• Saxophone
  • voice(perc)
  • 4 min

Programme Note

Nanu is a short dramatic scene.

Nanu means bear in Greenlandic. The basis of the work is a Greenlandic melody which also appears in my work Piseq. The melody is mentioned in among other places the ethnomusicologist Michael Hauser’s book Traditional Greenlandic Music. where it is said that the song is part of the legend Anoritôk:

“The myth tells of the woman Anoritôk, whose son was killed by his fellow hunters because he had teased them. As a compensation she was given a bear cub which she reared and took care of. The bear played with the children of the settlement, and later the hunters took it out hunting with them. It was very good at providing food for its foster-mother, but when the hunting failed, it began to steal from the other hunters’ meat scaffolds. In the end they killed it. Anoritôk searched in vain and went up into the country behind the houses and sang:

She who believes she has a bear as a child,
Is marked by so much seeking,
A bear, a bear, a bear.

She kept on singing for a long time, and at last she turned into a stone. People used to bring sacrifices to her and smear her mouth with blubber.”

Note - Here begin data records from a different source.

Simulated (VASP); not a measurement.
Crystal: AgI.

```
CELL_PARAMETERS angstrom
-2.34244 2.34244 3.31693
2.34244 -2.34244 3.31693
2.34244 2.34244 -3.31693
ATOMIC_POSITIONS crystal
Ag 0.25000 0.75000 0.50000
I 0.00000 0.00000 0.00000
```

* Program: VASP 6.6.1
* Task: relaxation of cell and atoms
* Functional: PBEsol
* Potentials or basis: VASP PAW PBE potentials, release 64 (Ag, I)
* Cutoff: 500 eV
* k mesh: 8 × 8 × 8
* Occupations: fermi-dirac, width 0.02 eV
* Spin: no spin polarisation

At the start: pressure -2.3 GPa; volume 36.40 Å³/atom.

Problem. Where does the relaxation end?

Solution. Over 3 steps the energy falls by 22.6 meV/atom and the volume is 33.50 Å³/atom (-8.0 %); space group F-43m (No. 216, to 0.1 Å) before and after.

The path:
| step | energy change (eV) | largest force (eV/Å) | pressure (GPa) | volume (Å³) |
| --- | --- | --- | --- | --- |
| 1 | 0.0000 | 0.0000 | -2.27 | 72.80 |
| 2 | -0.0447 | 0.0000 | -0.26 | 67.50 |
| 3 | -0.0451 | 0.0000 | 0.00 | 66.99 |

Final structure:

When performing Nanu the singer should be dressed in a dark cloak with a hood or similar clothes that reach all the way to the floor. At first the singer kneels on the stage with her or his back to the audience, covered by the cloak. The stones on which she/he plays should be hidden from the audience. The saxophonist is first heard backstage, but in the first part of the piece moves on to the stage and circles around the singer, who begins to move, preferably rocking like a Greenlandic drum singer, as the melismata grow in compass and strength, and slowly gets up when the melody appears in the saxophone part (b. 81). At last she/he turns around and faces the audience at the point where the melody appears in the singing part (b. 90). In the last part of the work the singer turns around again and stands with her/his back to the audience (like a pillar of stone), and the saxophonist withdraws circling.

Any lighting should be simple with the singer in focus and should follow the curve of the music: dimmed light in the beginning, maximum light when the singer sings towards the audience, dimmed light at the end.